RFR: 8352565: Add native method implementation of Reference.get() [v6]
Vladimir Ivanov
vlivanov at openjdk.org
Thu May 29 01:16:52 UTC 2025
On Sat, 24 May 2025 04:57:39 GMT, Kim Barrett <kbarrett at openjdk.org> wrote:
>> As I understand, `JDK-8271862` was about migrating to non-virtual intrinsic method.
>> In case of `Reference::get()`, you already have a virtual public method marked as `@IntrinsicCandidate`. And the patch doesn't change anything there. So, unless I miss something, I believe the comment is misleading.
>
> The comment is about why we have native `get0` at all, rather than just making
> `get` also be native.
>
>> [...] JDK-8271862 was about migrating to non-virtual intrinsic method.
>
> That's not a correct summary of JDK-8271862. That change was about migrating
> away from having a method that was all 3 of (1) intrinsic (2) native, and (3)

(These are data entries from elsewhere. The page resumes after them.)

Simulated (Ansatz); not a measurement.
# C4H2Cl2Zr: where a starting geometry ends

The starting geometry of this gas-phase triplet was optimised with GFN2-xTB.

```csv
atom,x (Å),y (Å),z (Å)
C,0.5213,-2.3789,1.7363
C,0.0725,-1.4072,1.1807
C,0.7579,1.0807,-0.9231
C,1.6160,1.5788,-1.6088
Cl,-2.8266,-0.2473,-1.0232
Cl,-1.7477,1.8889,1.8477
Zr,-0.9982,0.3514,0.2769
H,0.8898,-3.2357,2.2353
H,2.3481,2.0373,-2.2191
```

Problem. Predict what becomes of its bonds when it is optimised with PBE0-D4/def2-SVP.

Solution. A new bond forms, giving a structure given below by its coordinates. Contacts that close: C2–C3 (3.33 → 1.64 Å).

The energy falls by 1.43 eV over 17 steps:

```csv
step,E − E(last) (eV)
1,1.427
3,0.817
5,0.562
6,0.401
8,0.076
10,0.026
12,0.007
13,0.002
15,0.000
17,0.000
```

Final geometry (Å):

> virtual. It split that method into two parts, and allocated the properties to
> them in such a way that neither had all 3. There are several possible
> allocations of the properties to the methods that would have worked. In this
> case we already had all the machinary in place for `refersTo0` to be intrinsic
> and native, so the allocation that didn't require a bunch of renaming for
> consistency was to introduce `refersToImpl` to provide the virtual part.
>
> For this PR we have a method that is already intrinsic and virtual. Of course,
> we don't want to make it native too. Since we already have all the machinary
> in place for `get` to be intrinsic and virtual, the allocation that didn't
> require a bunch of renaming for consistency was to introduce native `get0` for
> use as the non-intrinsic implementation of `get`. See also here:
> https://github.com/openjdk/jdk/pull/24315#discussion_r2039137923
The current limitation of intrinsics support in C1/C2 is that intrinsics are always applied in the context of some method (as part of inlining). If a method is at the root of the compilation, it is never intrinsified.
The problem with virtual intrinsic methods is that when devirtualization fails, the call site ends up permanently calling into non-intrinsified version. That's what `refersTo0` initially suffered (fixed by JDK-8271862). `Reference::refersTo0` was virtual intrinsic method (no intrinsic when no inlining, hence call into native) and once it was untangled (virtual `refersToImpl` calls non-virtual intrinsic method `refersTo0`) intrinsification happens reliably in the context of `refersToImpl`.